Niall Williams’s History of the Rain and the Book Group

Niall Williams, History of the Rain (Bloomsbury 2014)

Before the meeting: I fell in love with this book at the first paragraph:

The longer my father lived in this world the more he knew there was another to come. It was not that he thought this world beyond saving, although in darkness I suppose there was some of that, but rather that he imagined there must be a finer one where God corrected His mistakes and men and women lived in the second draft of Creation and did not know despair.
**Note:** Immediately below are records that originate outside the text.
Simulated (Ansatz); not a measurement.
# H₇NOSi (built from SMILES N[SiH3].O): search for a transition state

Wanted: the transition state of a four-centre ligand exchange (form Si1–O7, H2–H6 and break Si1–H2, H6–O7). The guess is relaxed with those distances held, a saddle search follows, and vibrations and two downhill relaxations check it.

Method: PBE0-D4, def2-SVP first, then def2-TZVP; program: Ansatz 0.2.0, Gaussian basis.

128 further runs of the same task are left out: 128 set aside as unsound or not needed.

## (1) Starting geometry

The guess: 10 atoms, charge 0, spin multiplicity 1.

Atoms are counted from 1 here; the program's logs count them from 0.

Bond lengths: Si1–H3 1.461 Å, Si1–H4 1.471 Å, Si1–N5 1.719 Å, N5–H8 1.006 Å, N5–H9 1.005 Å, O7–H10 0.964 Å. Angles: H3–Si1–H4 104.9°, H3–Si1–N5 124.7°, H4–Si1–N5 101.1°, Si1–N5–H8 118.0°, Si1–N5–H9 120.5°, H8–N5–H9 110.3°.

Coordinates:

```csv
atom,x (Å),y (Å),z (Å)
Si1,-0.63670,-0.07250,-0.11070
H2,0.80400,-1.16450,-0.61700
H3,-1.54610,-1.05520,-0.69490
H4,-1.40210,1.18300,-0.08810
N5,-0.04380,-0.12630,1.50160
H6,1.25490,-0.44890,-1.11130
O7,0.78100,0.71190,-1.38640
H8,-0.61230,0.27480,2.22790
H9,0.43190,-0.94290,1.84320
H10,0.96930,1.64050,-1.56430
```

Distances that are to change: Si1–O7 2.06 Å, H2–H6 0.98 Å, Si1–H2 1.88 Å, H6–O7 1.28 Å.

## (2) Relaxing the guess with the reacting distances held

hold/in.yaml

That’s nineteen-year-old Ruth Swain, whose mother is a MacCarroll, writing from her sickbed in a book-filled room at the top of a house in the tiny Irish village of Faha, where it has been raining for centuries.

Ruth has inherited her father’s vast library and her head is filled with the books she has read while sick, especially the novels of Dickens. As she tells us the story of her family – her grandparents Irish and English, her mother Mary, her father Virgil and her twin brother Aeneas whom everyone calls Aeny – her prose bristles with references to those books, usually taking the intertextuality to a comic extreme by naming the book’s publisher, date of publication, and its number on her father’s shelves. Her style, as she is told by a schoolteacher who visits her, is ‘a bit Extreme’:

I am that anachronism, a book-reader, and from this my writing has developed Eccentric Superabundance of Style, Alarming Borrowings, Erratic Fluctuations, and I Must lose my tendency to Capitalisation.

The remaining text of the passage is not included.